Wear Sunscreen.

Hello Class!

This week we will be focusing a lot about writing advice. In these writing tasks, it is important to consider both your tone and audience. I’ve found another piece of writing from a column for you, an essay entitled “Advice, like youth, probably just wasted on the young”. It was written Mary Schmich for the Chicago Tribune and is most commonly known by the title Wear Sunscreen. It was set to music by Australian Director Baz Luhrmann (The guy who directed that adaption of The Great Gatsby with a film score by Jay-Z). We’re going to listen to this Baz Luhrmann version, but here is the original essay for you to look at. Tell me in the comments below about the tone and audience:

Advice, like youth, probably just wasted on the young

by Mary Schmich

“Inside every adult lurks a graduation speaker dying to get out, some world-weary pundit eager to pontificate on life to young people who’d rather be Rollerblading. Most of us, alas, will never be invited to sow our words of wisdom among an audience of caps and gowns, but there’s no reason we can’t entertain ourselves by composing a Guide to Life for Graduates.

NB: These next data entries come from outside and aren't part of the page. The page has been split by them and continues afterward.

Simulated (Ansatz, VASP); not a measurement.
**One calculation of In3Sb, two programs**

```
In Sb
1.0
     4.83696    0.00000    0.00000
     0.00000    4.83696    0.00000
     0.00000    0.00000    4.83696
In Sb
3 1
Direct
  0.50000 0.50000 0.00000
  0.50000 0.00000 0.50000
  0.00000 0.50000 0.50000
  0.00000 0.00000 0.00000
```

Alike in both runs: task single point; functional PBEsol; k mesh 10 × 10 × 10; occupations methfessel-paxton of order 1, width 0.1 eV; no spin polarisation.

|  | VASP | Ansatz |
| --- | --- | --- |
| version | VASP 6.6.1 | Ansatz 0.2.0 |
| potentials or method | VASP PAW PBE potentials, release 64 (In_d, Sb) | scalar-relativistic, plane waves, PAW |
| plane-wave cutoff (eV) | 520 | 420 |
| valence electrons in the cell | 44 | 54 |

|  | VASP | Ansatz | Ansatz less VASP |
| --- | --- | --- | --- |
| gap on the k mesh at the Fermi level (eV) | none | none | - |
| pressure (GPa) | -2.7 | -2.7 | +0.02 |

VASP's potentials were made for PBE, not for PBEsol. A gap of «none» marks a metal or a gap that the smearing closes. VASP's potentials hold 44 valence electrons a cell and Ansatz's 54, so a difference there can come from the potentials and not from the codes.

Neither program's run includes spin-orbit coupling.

I encourage anyone over 26 to try this and thank you for indulging my attempt.Ladies and gentlemen of the class of ’97:

Wear sunscreen.

If I could offer you only one tip for the future, sunscreen would be it. The long-term benefits of sunscreen have been proved by scientists, whereas the rest of my advice has no basis more reliable than my own meandering experience. I will dispense this advice now.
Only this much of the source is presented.